In the screen shots, 5V0_Ride is a super cap/mains power line. 5V0_SOM is the 5V0_Ride signal that goes through a FET. NANO_EN is POWER_EN (Nano), REG_EN is SYS_RESET (Nano), SHDN_REQ is SHUTDOWN_REQ (Nano).

The only think I can think of that would cause this issue is a brown out on the PMIC on the Jetson. But we don’t see the power supply dip when we apply power to the Jetson or raise POWER_EN high on the SOM.

The plot thickens. We soldered a bunch of wires onto various power rails directly on the Jetson Nano. Below is a capture of a failed boot at room temperature.

PGOOD is an indicator that external power has been applied to the carrier board. There is a (roughly) 0.9V core voltage that fails to come up. Zooming in on the power up sequence:

The 5V SOM comes up nice and clean, we generate the SET pulse (just like the NANO Dev kit). We then drive NANO_EN (POWER_EN) high which should bring the supplies up and boot the Nano. You can see the various power supplies come up, but it never boots.

Below is a good boot. There is not much difference, other than the 0.9V rail comes up (core voltage???) and the unit boots.

This appears to be a flaw in the Jetson Nano. We are running Jetpack 32.4.2 (using meta-tegra GitHub - OE4T/meta-tegra at dunfell-l4t-r32.4.2). I don’t see any release note changes to Tegraboot that would improve this issue.

Below is a picture of the power rails on the Nano and how we labeled them.

Hi, I don’t think you should consider the rails of PMIC. For custom carrier design, customer only needs to follow the design guide and reference schematic of devkit carrier board. The key point is to let module power on first and then the rails of carrier. After power rails are stable, to assert POWER_EN will power on system correctly.

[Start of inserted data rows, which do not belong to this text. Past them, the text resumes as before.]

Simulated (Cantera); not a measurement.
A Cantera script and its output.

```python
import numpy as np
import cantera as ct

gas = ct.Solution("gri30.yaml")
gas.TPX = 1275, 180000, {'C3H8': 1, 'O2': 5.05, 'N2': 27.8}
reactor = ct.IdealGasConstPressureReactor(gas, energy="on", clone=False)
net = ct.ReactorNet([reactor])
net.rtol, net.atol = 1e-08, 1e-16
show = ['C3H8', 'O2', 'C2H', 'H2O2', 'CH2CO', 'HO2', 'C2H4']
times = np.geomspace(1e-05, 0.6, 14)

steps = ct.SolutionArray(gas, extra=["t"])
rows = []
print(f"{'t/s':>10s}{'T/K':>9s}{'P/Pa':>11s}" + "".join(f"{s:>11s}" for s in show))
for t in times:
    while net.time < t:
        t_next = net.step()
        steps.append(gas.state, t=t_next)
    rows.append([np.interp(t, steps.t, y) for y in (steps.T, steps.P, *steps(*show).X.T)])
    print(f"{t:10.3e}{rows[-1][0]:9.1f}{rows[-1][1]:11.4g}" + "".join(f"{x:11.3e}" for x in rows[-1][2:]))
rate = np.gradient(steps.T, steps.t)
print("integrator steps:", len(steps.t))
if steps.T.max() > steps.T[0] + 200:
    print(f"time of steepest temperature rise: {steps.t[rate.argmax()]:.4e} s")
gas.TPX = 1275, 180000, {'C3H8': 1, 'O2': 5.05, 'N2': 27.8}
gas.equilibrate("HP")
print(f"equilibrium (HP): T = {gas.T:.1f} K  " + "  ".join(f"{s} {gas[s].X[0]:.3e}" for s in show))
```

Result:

I totally agree. We shouldn’t have to worry about the PMIC rails on the Jetson. But every single unit we have built (50+) exhibits this problem at different temperatures. We are trying to launch our product into production, but we obviously can’t do that if the Jetson will not power up. We need help to figure out what we might be doing wrong. We have followed ALL guidance in the design guide and Jetson dev kits. We have talked with FAE’s and had those FAE’s review our schematic. We even drove changes to the design guide to include times between various edges in the power up section.

Per your info, it is a random issue that could happen in high, low or even room temperature. Did you test with devkit in same settings? If no such issue with devkit, then the module is proved no problem. And then since it is random, it looks more like a component related issue on your custom board. In addition, can you use an oscilloscope to observe the details of 5V rails and POWER_EN signal?

The 5V rail and POWER_EN signals are shown in the scope plots above. It has been a while since we measured the signals on the dev kit. We can re-check that. What would happen if a signal was back fed into the Jetson before the 5V main rail is up or the POWER_EN signal? We are in the process of verifying we are not back feeding anything, but could that cause a problem like this?

Module should power on earlier than carrier so that the shared pins status won’t be affected.

Hi, please update your re-check result, is there any power rail on carrier board that will be on earlier than module’s? And what is the delay value between 5V stable and POWER_EN? It is not clear in your sequence.

Also how many modules have you tested? What’s the failure rate?

We compared the Jetson Nano Dev Kit 5V input to POWER_EN signal and compared it to our design.

The Jetson Nano devkit asserts POWER_EN 334 ms after application of 5V. Our design asserts POWER_EN 268 ms after application of 5V.

We don’t believe that is an issue. Per the Jetson Nano Product Design Guide v2.2:

We also tried increasing the delay and were still able to get the unit in a bad state.

We then power cycled the Jetson Nano Dev kit 50 times each at room temperature, +65 deg C and -25 deg C. In all cases the Jetson Nano booted. The Jetson Nano was programmed with our code, kernel, file system (based on Jetpack 32.4.2).

We did fine a path for 1.8V to leak back into the Jetson via the SYS_RESET signal. We fixed that and are still able to replicate the problem.

We then used Kapton tape to tape off all signals other than 5V, POWER_EN, SYS_RESET, and SHUTDOWN_REQ. We were still able to replicate the problem. So it appears to have something to do with our 5V power supply.

Below is a capture with the Kapton tape and the 1.8V (SYS_RESET) feedback fixed.

The unit successfully booted once, then was shut down and would not boot up for the second power cycle. At this point we think it has something to do with a quick transient droop in the 5V VDD_IN.

We have gotten every unit we have built to fail. So over 30-40 units now.

Hi, in your sequence why are there multi drops on PGOOD, 5V0_SOM and NANO_EN? It should be only one rising only during power on. For module power-on, it only needs stable 5V and then asserting POWER_EN.

Per your info, the issue can’t repro on devkit, and can repro on all your units, right? The power supply design should be checked and compared to devkit carefully. The 5V should be ON along after plug in.

Those images show multiple power cycles.

This looks like some component broken. How many modules have you tested? If the module are all good now, then it should be the carrier board component.

The power sequence looks good since it is multiple power cycles. If the module is good too, it might indicate something on carrier board cause this issue. Is there any log info output? That may be helpful.

Still suggest to compare your design to P3449 board to eliminate the difference, also there is a checklist table in product design guide that might be helpful too.